Crawley will suffer a further 89.7 per cent cut in revenue support from the Government over the next year. The reduction in funding since 2016/17 is £1.72m.

Despite this, the council has identified additional income, efficiencies and savings of £1.26m, meaning that the council’s element of Council Tax is set to rise by just 2.49 per cent, the equivalent of only 9p per week for a band D property.

The Cabinet has also recommended investment in:

  • £6m to purchase investment properties. The rental income generated from these will be used to help fund council services
  • More than £9m over three years for repairs to council homes
  • The purchase of a housing development in Broadfield, giving the council a good payback period and providing tenants with a more efficient service
  • A new integrated housing database to replace the council’s outdated systems
  • The ICT transformation programme.

West Sussex County Council is proposing a rise of £65.79 on a band D property (4.99 per cent), which will be debated at its Full Council meeting on 15 February. The precept for the Sussex Police and Crime Commissioner will rise by £24 on a band D property (14.47 per cent).

If the proposed rises are approved, for every pound paid in Council Tax, West Sussex County Council will receive 77.8p, Sussex Police will receive 10.7p with Crawley Borough Council receiving just 11.5p.

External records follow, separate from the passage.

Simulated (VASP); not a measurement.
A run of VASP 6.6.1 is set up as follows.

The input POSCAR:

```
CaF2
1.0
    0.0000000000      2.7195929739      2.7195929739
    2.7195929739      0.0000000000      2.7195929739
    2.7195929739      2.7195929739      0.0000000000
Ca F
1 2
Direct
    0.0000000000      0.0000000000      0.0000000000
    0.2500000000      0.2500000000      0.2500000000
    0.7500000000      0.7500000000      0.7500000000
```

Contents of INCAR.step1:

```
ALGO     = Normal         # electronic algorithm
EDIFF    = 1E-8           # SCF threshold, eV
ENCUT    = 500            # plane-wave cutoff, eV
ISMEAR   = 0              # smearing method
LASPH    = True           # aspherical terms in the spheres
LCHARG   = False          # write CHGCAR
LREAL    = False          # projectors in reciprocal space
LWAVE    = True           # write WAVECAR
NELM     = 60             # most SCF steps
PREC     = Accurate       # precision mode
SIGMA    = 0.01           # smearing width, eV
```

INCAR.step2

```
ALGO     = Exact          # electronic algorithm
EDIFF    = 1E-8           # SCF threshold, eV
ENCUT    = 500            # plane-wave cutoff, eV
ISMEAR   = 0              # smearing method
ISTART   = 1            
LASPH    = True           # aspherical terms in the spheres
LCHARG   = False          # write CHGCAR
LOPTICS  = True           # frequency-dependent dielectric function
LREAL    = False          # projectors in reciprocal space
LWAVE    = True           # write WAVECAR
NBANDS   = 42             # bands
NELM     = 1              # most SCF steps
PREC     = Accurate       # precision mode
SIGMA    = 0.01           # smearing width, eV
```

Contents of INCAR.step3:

Councillor Peter Lamb, Leader of Crawley Borough Council, said:

“Local services used to be paid from income tax, meaning those who earned more paid more. Due to government cuts to council and police funding, funding for these services increasingly comes from Council Tax which tends to hit pensioners and poorer residents hardest.

“While Crawley Borough Council is responsible for collecting all your Council Tax, more than 88 per cent of it goes to West Sussex County Council or Sussex Police. We’ve worked hard to ensure that Crawley Borough Council’s part of the bill is kept roughly in line with inflation, meaning that the ‘real terms’ increase this year comes exclusively from West Sussex and the police.”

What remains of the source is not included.